I want to note that this is only a very short summary of an incredibly profound tale, and I very much urge for anyone interested to read Clarissa Pinkola Estés’ brilliant and insightful storytelling, which includes a breakdown of the archetypal images and metaphors present in the story through a mythic and Jungian psychological lens.
As I carved and I forgot limbs and thought of “The Red Shoes”, I reflected on pieces of the story. Of feet symbolizing a basic sense of mobility and freedom, and red symbolizing both aliveness and loss of life (Estés 1995). How dismemberment in this tale is a metaphor for the loss of creativity and joy, and the danger women face every day in their life, to remain connected to the lives of their own making. The handmade shoes our protagonist starts with were created by her own ingenuity, and spoke of her inherent creativity and resourcefulness. In this tale the old woman doesn’t represent the crone archetype of wise old woman that lends insight and support, but rather the elder bent on tradition, the one that has assimilated to the collective’s status quo to her own detriment and loss of freedom.
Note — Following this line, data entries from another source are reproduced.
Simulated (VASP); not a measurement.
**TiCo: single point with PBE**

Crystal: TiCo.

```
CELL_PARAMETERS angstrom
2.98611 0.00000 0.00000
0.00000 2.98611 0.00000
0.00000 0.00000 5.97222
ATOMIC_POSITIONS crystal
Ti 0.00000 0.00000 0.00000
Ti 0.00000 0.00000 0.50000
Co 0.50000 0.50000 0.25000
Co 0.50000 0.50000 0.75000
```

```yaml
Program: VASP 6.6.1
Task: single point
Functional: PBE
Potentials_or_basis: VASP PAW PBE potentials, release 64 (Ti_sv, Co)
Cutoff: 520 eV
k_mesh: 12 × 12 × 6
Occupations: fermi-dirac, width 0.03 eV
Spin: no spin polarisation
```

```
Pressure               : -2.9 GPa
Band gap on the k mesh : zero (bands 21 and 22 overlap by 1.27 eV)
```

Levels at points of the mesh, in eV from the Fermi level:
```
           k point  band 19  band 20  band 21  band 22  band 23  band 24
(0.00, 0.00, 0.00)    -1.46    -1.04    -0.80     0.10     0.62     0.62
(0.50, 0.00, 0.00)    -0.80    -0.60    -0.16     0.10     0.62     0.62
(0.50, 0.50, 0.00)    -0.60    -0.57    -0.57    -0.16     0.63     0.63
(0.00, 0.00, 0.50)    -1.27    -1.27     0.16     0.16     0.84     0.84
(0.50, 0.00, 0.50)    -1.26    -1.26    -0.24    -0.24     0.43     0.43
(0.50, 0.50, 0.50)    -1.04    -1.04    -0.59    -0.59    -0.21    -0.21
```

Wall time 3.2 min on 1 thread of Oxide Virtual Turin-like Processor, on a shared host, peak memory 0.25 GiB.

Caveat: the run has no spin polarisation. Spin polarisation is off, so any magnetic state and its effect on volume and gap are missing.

As the old woman of the story assimilates the little girl into a world where she must stand straight, and not skip or fall out of line, she robs her of her inner joy and spark. And what happens when we disconnect from the thing that makes us feel alive? We start to attach to anything that makes us feel anything. As Estes (1995) puts it, “Like all captured creatures, we fall into a sadness that leads to an obsessive yearning, often characterized in my practice as “the restlessness with no name” (p.227). She later adds that it’s important to be discerning of what it is that we’re taking on when it seems easy or trouble-free, “especially if, in exchange, we are asked to surrender our personal creative joy to a cremating fire rather than an enklinding one of our own making” (Estes 1995, p. 227).
There’s so much in this chapter of Women Who Run with Wolves that I will again direct anyone reading this to the original material for a much richer analysis and deep dive of the embedded meanings and messages of this story. But for the sake of contextualizing my project, I’ve wanted to include some points that I’ve been lingering on since re-reading this story.
Today my piece led me to think of my own disconnect to my creative life, and how I myself have lost my way a few times, and been swept up by the gold guilden carriage, and taken on the wrong pair of red shoes, forgetting the handmade ones that although scrappy, were ultimately of my own doing. I thought of how my own creativity has been endangered too easily as I let myself lose focus, and instead given too much of myself to things, spaces, and substances that were robbing me of this vital spark.
I thought of what it’d mean to reclaim my creative spark and passion, to regain my limbs, my hands and feet, and their ability to carry me to new places and new chapters. To connect to a life that is in line with my values and the world I want to be part of.
This turned out to be only the first step of a much larger alchemical experiment in class. From this initial exercise, we came together to allow our creations to give way to new forms and iterations. As the process unfolds and grows and spirals, I wanted to make sense of this initial part, and all that has already risen for me. I’ve also been sitting on the story of “The Red Shoes”, and I appreciate the opportunity to pluck some of it out.
In terms of reflecting on how this connects to 52 Projects, considering anima/animus and dismemberment affirm this experiment as a way for me to reclaim being, creating, collaborating, and following up on my commitment to show up. Even if I need time and progress to be spiral rather than linear. Regardless of how it happens or what tools I lean on, this process is much bigger, and essentially seeks to recapture my lost limbs.